This book is no easy read – and not just because the font size shrinks to almost nothing on a regular basis. It is clearly not meant as an accessible study with the general reader or undergraduate in view. It is exactly what its title claims it to be, a critical review in the first instance of how certain scholars in the last thirty years, many of them German, have reconstructed the history of Christianity in the first two centuries after the birth of Christ, looking above all at the account these scholars give of communities behind the New Testament texts. After the brief introduction chapters are devoted to ‘conventional’ studies, studies ‘from the perspective of feminist theology’, studies on social history, on Christianity in particular cities (Rome, Antioch, Philippi, Thessalonica, and Ephesus), and on particular topics within Early Church History. Within each chapter Lüdemann proceeds book by book providing abstracts and often trenchant, astringent, comments. Theissen, Meeks, Schüssler Fiorenza, are each examined and faulted (the latter, for example, for the thesis that ‘the first testimony to the resurrection came from women’, which Lüdemann sees as dependent on relatively late strands in the New Testament texts that cannot be held as historically reliable (p. 92).

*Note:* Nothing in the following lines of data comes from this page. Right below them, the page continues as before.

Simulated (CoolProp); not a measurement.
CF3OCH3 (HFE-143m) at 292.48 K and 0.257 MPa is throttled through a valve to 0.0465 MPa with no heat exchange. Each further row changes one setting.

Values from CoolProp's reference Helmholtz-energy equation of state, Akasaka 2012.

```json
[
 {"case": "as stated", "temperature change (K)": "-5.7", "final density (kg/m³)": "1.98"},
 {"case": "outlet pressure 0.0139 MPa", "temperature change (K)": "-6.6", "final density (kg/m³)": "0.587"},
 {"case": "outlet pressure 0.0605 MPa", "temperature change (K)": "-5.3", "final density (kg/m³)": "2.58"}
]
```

Two substantial appendices (pp. 147–62, 163–77) deal with pre-Christian Gnosticism and with Theissen's A Theory of Primitive Christian Religion; these are in fact the best parts of the book. In the second, amongst much else, Theissen's view of the New Testament canon as ‘a confession of plurality’ is roundly rejected. Lüdemann aids teachers and scholars who wish to keep abreast of contemporary research, and take the measure of its variable worth, but that aid is strictly limited by the absence of any ‘maps’ of the local terrain; there is no guiding narrative of scholarly investigation and dispute; nor is there a subject index. Very few other than the odd reviewer would try to read this book from cover to cover, but in a world where people may be bewildered by the variety of books on contested subjects, and where theological pre-suppositions can unduly influence views of history, some will be grateful for the opportunity to consult this work to see what one highly learned scholar makes of studies by others in his field.